Hee is a place for all you divers where it is not only legal, they aid you in capturing rock, fish, inverts, etc. They will package it for you for the trip home and have holding tanks as well. My friend and I are considering this at some point next year.

tdwyatt
01-04-2005, 10:01 PM
info you need to collect in Florida.

http://www.floridamarine.org/features/view_article.asp?id=23440

Actually, contrary to a previous post, there IS a difference between speciation of quartz/feldspar based substrates and calcareous based substrates, much of it has to do with the presence of calcium in the interstitial water and the species that are capable of colonizing these substrates to their advantage. In adition, temperate water substrates have many organisms that require the temperature conditions present in temperate waters, and will fail to thrive or die in constant water temps of 80 to 85 degrees F.

Organisms that live in near shore conditions are also adapted through Darwinian selection to those conditions, whether these are fluctuating salinities or high nitrate/phosphate, etc conditiions, and most often represent what we consider nuisance algal and related species.

Just a few things to mull over when considering what our ultimate goal is for systems emulating tropical Pacific coral biotopes.

mafiaman
01-05-2005, 8:12 PM
I have 150# of sand that came from the sea floor 2 miles North by North west of Alligator Light, Mile marker 90 + or - in the florida keys.
And it bubbles like boiling water when viniger is poured on it.
So contrary to Williams statement in and earlyer post, This sand is not quarts. And it searved me well for two years.

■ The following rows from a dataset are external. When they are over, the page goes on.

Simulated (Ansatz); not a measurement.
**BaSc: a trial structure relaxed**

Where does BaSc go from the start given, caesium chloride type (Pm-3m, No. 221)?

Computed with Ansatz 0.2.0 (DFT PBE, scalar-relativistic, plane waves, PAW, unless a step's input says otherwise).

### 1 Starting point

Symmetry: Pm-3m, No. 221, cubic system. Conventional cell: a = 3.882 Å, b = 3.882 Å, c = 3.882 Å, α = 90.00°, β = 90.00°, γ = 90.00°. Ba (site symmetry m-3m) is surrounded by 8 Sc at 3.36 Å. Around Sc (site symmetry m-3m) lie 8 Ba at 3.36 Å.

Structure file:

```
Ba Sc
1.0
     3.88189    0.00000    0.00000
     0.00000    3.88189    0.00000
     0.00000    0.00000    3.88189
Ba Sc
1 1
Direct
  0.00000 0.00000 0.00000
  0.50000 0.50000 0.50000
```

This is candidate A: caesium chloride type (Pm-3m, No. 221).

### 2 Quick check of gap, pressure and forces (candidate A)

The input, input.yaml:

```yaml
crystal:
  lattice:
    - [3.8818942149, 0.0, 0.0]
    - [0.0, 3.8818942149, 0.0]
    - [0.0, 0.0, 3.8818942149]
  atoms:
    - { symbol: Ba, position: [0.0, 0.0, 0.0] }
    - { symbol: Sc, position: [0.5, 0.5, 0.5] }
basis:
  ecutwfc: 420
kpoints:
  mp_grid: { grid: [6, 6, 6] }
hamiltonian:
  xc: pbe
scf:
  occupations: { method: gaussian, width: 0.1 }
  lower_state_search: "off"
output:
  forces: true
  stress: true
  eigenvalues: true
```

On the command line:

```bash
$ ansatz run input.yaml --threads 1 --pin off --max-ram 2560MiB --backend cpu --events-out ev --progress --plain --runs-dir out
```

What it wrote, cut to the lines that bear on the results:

I didn't understand much of what Tom said about it.( most times I don't) ;)

tdwyatt
01-05-2005, 10:37 PM
I have 150# of sand that came from the sea floor 2 miles North by North west of Alligator Light, Mile marker 90 + or - in the florida keys.
And it bubbles like boiling water when viniger is poured on it.
So contrary to Williams statement in and earlyer post, This sand is not quarts. And it searved me well for two years.

I didn't understand much of what Tom said about it.( most times I don't) ;):D

just that there is a difference between quartz eroded silicate/feldspar sand from the coast of tempereate states like SC, Ga, northern Florida as far south as mid peninsula; and the sand found in the subtropical areas of Florida and the tropical Keys. You can tell when you walk on it, as most folks can walk on silica sand beaches, aragonite granules, however, are another story. The organisms that live in those semi-tropical and tropical waters are the ones that will do well in tanks set at our normal aquaria temps at 80 degrees F.

Chris's test for calcium carbonate sands is dead on, if it doesn't bubble, the sand isn't calcium carbonate.